After, we drove to her apartment, in a suburb of Philadelphia.  In a two-bed-two-bath, with high ceilings and broken bar stools.  I slept on the couch, the air conditioning turned on to combat the insidious humidity that unapologetically clings to your body like static.  There was no getting rid of the heat, and I was introduced to it in Philadelphia.

And the next morning, when I dropped Carissa off at work to have her car for the day, I stripped my sweaty shirt off and sat for a while in the parking lot of her complex, marveling at the greenery and the way birds sang higher notes.  Beads formed, breath shortened, and I followed the familiar zigzag of hallways that led to her doorstep.  I drank the rest of my gas station coffee and found every movement of mine echoing in her airy apartment.  I had time to think, to relax, to hear myself and my opinions.  I had time, for the first time in a long time.

So I cleaned her apartment.  I did the dishes and folded blankets.  I put laundry away and wiped my spit from the sink.  I did it because I wanted to show I loved her in a way she wouldn't expect.  I like to be kept busy, and I'm good at distracting myself from myself.  The echoes were almost too loud, they drowned out the birdcalls I loved so much.
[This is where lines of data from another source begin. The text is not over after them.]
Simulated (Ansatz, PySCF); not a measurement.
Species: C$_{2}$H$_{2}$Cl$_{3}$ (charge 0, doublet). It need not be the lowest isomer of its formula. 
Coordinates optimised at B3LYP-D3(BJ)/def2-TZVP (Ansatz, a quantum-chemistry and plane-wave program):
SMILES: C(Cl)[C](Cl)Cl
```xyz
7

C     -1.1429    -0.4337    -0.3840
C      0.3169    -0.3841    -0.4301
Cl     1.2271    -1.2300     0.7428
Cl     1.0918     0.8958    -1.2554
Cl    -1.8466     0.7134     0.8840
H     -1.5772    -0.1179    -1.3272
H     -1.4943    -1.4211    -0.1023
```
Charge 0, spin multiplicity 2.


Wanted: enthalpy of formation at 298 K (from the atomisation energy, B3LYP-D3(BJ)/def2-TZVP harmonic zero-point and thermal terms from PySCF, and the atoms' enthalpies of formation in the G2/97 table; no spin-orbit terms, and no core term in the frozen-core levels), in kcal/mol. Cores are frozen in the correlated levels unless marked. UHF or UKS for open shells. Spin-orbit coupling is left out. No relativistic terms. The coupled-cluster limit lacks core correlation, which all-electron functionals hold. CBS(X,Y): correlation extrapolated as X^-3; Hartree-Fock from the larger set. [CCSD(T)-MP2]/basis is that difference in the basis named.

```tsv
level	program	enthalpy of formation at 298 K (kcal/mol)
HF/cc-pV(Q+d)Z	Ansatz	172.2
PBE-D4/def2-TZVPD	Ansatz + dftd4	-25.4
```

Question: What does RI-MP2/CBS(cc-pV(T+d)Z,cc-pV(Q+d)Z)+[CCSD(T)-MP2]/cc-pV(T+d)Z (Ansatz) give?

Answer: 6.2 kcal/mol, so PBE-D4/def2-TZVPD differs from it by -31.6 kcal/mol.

When it was time to pick up Carissa, we headed towards Richmond, Virginia, the overnight stop on our way to Pinetops, North Carolina.  We shot down lanes, followed banks and rivers.  We covered more mileage in the Chesapeake Bay Watershed than I had in years.  We stocked up on snacks, and stopped once to buy lottery tickets outside of Baltimore.  Carissa drove the whole way and I watched her lips move in the cold blue hues of her dashboard as we sang along to the radio.  It was a night when the water made the air cold and we fogged up the windows from laughing at ourselves.

We checked into a Microtel that had bulletproof glass and slept in a queen-sized bed, waking up five hours later to pull into my brother's driveway by nine the next morning.